Mahendra Tikait, who was hailed as “messiah” of farmers, had inherited the ‘Chaudhary' title of the regional Baliyan khap (a social and administrative system in parts of north India) at the age of eight from his father.

Going by the tradition of the khap, the title passed on to his elder son and Rakesh Tikait's elder brother Naresh.

But Rakesh Tikait, a BA graduate from the Meerut University, was designated national spokesperson of the BKU.

He has two younger brothers -- Surendra, who works as a manager in a sugar mill, and Narendra, engaged in agriculture.

The father of three -- two daughters and a son -- has been at loggerheads with various governments on a range of farmers' issues, including loan waivers, minimum support price, power tariff and land acquisition in states such as UP, Haryana Rajasthan, Madhya Pradesh.

He also tried his hand at elections but lost both times.

In 2007, he contested the Uttar Pradesh assembly polls from Khatauli constituency in Muzaffarnagar as an independent candidate.

In 2014, he fought the Lok Sabha election from Amroha district on a Rashtriya Lok Dal ticket.

It's an affluent family.

Ahead of the 2014 polls, Tikait had declared assets worth Rs 4.25 crore, including Rs 10 lakh cash, and liabilities of Rs 10.95 lakh with land worth over Rs 3 crore forming the biggest chunk of his assets.

He also declared three criminal cases against him in the election affidavit.

These cases were lodged in Meerut and Muzaffarnagar in Uttar Pradesh, and Anuppur in Madhya Pradesh.

The vocal farmer leader had to spend nights behind the bars for defying public servant's orders during several of the protests that he has led in the past decade.

Having dug in his heels along with his supporters at the Ghazipur border amid a deadlock with the Centre over the new farm laws, Tikait on Saturday was once again teary eyed.

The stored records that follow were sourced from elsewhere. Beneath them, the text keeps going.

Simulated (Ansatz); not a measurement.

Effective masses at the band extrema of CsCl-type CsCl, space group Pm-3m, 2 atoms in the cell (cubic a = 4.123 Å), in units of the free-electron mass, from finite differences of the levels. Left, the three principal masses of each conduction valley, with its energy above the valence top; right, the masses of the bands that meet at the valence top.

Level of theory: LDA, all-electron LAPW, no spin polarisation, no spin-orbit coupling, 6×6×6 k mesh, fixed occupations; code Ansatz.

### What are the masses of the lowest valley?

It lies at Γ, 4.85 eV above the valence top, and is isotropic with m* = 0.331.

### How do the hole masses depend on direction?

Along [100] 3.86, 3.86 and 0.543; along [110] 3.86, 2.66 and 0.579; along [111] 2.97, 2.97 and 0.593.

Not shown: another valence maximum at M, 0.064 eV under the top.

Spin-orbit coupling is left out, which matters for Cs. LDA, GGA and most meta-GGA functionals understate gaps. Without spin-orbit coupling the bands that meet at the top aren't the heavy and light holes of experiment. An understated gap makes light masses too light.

But this time overwhelmed by emotion as villagers, including children, reached the protest site carrying water, homemade food and buttermilk, after he announced he would drink water only when farmers will bring it since the local administration had barred water tankers at the protest site.

Rakesh Tikait is now the cynosure of many eyes -- and it's not just farmers.